How to Behave in a Public Library

By: Sam. Age: 23 Months.

Step 1: Upon entering, return your books! No delinquent status for us! Push them through the slot one a time even though the whole stack would easily fit at once. Watch to make sure that each one makes it all the way down to the book pile at the bottom of the bin before depositing the next one. A line of annoyed, impatient people should form behind you. They can wait, this is your show.


Step 2: Growl or hum at a low yet noticeable volume wherever you go. This is how people will know when you’re coming. Like entrance music.

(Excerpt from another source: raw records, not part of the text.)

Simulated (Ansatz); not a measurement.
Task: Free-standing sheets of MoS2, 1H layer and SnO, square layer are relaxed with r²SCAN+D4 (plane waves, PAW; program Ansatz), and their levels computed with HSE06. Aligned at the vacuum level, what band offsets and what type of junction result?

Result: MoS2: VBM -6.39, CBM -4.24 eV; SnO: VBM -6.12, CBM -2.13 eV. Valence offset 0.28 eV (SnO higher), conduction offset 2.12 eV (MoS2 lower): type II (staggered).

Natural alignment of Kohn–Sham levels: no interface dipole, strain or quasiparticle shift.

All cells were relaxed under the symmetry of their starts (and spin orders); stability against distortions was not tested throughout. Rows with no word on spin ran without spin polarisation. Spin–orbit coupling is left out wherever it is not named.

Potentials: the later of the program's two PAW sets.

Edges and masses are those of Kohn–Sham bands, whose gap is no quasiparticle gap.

Step 3: Weave in and out of the ropes marking off the aisles at the front desk. If you happen to knock one over, so be it! Serves them right for putting them at toddler-head-height to begin with.


Step 4: Run everywhere. Giggle and squeal loudly when you see your mom chasing you! And don’t be alarmed by the redness of her face—she won’t hurt you in public!


Step 5: As you run by the self check-out stations, slow down to become mesmerized by the computer screens and neon lights of the scanners—it is okay to temporarily cease your humming at this point as long as you resume as soon as you proceed past them. Graze the palm of your hand along each glass panel, even if a stranger is standing there checking out books. He or she will be glad to see you.


Step 6: Sit quietly in your mom’s lap while you wait for story time to begin. As soon as Mr. Ron sits down in his chair and opens the first book, immediately dive into her bag to see if she brought a snack. If she did, demand to eat it. NOW! If she didn’t, grab as many sticks of gum as you can fit in your hand. Then, put them all in your mouth at once. Chew with your mouth open and grin at everyone who makes eye contact with you.


Step 7: If Mr. Ron picks a book that sounds educational—letters, counting, shapes—go stand at the window to watch the traffic below. Remember to press your sticky fingers on the glass, and breathe heavily onto it. When you see a truck, police car, or ambulance outside, notify everyone in the room. Bonus: If you see a trash truck, yell out “I stink!” repeatedly until your mom acknowledges you.


Step 8: Select one adult in the room and step on his or her fingers. Frequently. Choose someone who looks familiar because that means you’ve probably targeted him/her before.


Step 9: Only participate in the songs which require your mom to pick you up and spin you around. If they sing something childish, like “Shake Your Sillies Out,” return to your spot by the window. Look glum. Make the adults feel sorry for you because, you know, “you’re too young to be this jaded.”


Step 10: If your mom has the audacity to put you in time-out, do as your told, but make sure the world knows you’re angry about it. Slouch. And scowl at anyone who has the nerve to glance in your direction.


Step 11: When you’re told to pick out books, only pick lengthy chapter books. Or those complicated-situation-themed books that are about topics that don’t apply to your family. Like going through a divorce. Or the sudden death of a pet. Or growing up with two mommies. Perhaps migrating to a new country and not knowing the language. All are fun!


Step 12: When it’s time to go, your mom will always choose the self check-out. Press as many buttons on the touch screen as you can! Don’t worry about what they mean—you won’t have time for that because you’re probably on your way to time-out again. Don’t forget to scowl!


Alternate Brother Activity: If Nate—sadly—does not have school and gets to come with you to the library, be sure to include him in your story time antics! Wrestle with him on the floor. Or race him from the back of the room to the very front! Make Mr. Ron remember why Nate’s “on his naughty list.”